Camp railway track

Three reconstructed sections of the camp railway track were installed around the museum in 2016, connected together by a pleasant trail of approximately 4 kilometres long. This route also takes you past the execution site.

At the end of 1943, the German occupiers were looking for a suitable place for an aircraft scrapyard. Aircraft scrap could be reused for the war effort. There was enough room in and around Camp Vught to set up an annex of the scrapyard in Utrecht: the Zerlegebetrieb Herzogenbusch. But a railway line was needed to transport the heavy equipment. The railway line, which connected up with the railway line between Tilburg and ’s-Hertogenbosch, was laid by prisoners – known as the Eisenbahnbau Kommando – in February and March 1944. At its peak, 350 to 400 wagons carrying scrap entered and left the camp.

The first time the railway line was used to transport prisoners was on 24 May 1944, when 650 men from the camp were deported to Dachau. A train carrying ‘Philips Jews’ left for Auschwitz on 2 June 1944. Another two trains carrying prisoners to Sachsenhausen and Ravensbrück left in September. Subsequently, 200 remaining prisoners who were held hostage had to clean up Camp Vught. They loaded the bulk of the camp’s fixtures and fittings into trains bound for the camp at Bergen-Belsen. The last prisoners were freed on 17 September and the camp was taken over by the Wehrmacht. The town of Vught was liberated on 26 and 27 October 1944.

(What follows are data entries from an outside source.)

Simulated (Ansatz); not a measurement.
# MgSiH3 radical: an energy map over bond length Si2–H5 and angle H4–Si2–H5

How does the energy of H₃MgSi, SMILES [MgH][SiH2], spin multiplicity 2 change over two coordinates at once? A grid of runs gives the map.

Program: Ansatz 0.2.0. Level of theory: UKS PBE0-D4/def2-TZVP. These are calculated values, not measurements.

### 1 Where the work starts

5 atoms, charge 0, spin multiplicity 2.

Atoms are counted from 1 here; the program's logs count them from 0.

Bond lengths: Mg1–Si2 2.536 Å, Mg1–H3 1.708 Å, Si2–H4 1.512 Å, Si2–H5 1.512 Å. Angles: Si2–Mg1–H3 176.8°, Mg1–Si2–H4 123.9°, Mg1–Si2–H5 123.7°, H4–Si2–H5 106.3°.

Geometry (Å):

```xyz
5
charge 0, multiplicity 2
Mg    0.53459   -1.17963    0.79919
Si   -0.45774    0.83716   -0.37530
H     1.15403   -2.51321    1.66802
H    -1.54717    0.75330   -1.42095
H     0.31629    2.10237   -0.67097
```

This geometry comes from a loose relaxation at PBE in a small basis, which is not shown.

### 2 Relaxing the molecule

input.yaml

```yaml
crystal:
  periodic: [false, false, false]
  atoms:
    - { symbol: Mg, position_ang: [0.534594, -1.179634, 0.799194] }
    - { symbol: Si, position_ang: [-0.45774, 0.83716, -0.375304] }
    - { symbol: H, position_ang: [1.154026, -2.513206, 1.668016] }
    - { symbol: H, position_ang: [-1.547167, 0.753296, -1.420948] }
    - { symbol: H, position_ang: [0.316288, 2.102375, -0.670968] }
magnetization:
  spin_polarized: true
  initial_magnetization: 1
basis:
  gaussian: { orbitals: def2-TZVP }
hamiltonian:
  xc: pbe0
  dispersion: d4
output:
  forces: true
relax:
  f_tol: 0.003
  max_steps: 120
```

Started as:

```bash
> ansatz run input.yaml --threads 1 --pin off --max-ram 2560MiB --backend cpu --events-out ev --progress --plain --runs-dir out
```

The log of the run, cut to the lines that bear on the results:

The railway line fell into disuse for a while after the war was over, until it was eventually removed in June 1948. At the request of Camp Vught National Memorial, part of another railway line from ’s-Hertogenbosch was stored in military barracks in 2013, the intention being to place a few sections to replicate the original. Since 2016, this part of the camp’s history has been made visible again at three places around the memorial centre (where Loonsebaan crosses Breautélaan, at the access road to the firing squad site, and to the rear of Camp Vught National Memorial), and there are information panels at each one.

Goods wagons

Two historic ‘Oppeln’-type goods wagons were brought here in early 2022 after being restored. They stand in the exact spot where a special branch line once ran from the ‘s-Hertogenbosch – Tilburg railway line to Camp Vught.

From here a path leads across the former railway line to the main building of Camp Vught National Memorial.
By car, you pass the wagons on your way to the museum, on your right side.